Hmm, where did you read that? I have been using deferred contexts quite happily for the last year or so. My main development machine has a Radeon RX 580.

I actually tried it on multiple AMD gpus, the one of them being a RX470 if I remember. But it was more than 2 years ago, maybe they caught up now.

I can't check on AMD right now, but I checked on my Intel integrated 620 and that also doesn't support it.

 

On 10/22/2018 at 1:30 PM, GuyWithBeard said:

Hmm, where did you read that? I have been using deferred contexts quite happily for the last year or so. My main development machine has a Radeon RX 580.

AMD doesn't support the "Driver Command Lists" feature for deferred contexts. This means that the D3D11 runtime lets you use deferred contexts, but instead of storing commands in actual hw-specific command buffers it will store them in a device-agnostic intermediate buffers. The runtime will then serialize those commands and pass them to the driver to create the final command buffer for the GPU. While this can possibly let you parallelize certain aspects of submitting commands, the actual command buffer generation is going to happen on a single thread. Thus you may be better off using a single thread and letting the CPU reach peak turbo clocks instead of trying to use multiple threads/cores to generate deferred command lists.

Like turanszkij mentioned, D3D11 is just a really poor fit for multithreading in terms of its core level of abstraction. It tries to hide dependencies and asynchronous execution from you, and it's hard to do all of that hiding and abstraction unless the command submission is single-threaded or otherwise serialized.

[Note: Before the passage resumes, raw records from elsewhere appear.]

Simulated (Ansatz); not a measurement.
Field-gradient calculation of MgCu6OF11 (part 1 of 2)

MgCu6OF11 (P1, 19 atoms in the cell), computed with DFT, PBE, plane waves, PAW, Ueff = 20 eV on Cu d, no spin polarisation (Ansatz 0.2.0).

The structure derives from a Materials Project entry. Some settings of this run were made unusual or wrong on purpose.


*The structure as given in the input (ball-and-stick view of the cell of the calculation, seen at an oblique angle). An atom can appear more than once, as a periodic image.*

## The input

Excellent explanation MJP, thanks. I have been using deferred contexts solely because they more closely match the command list/command buffer concept used by DX12/Vulkan. While I support all three APIs my renderer is in fact still single threaded so I haven't done any serious multithreaded command submission yet, which is why I haven't looked all that much into the performance of the deferred contexts vs. immediate contexts on my AMD machine.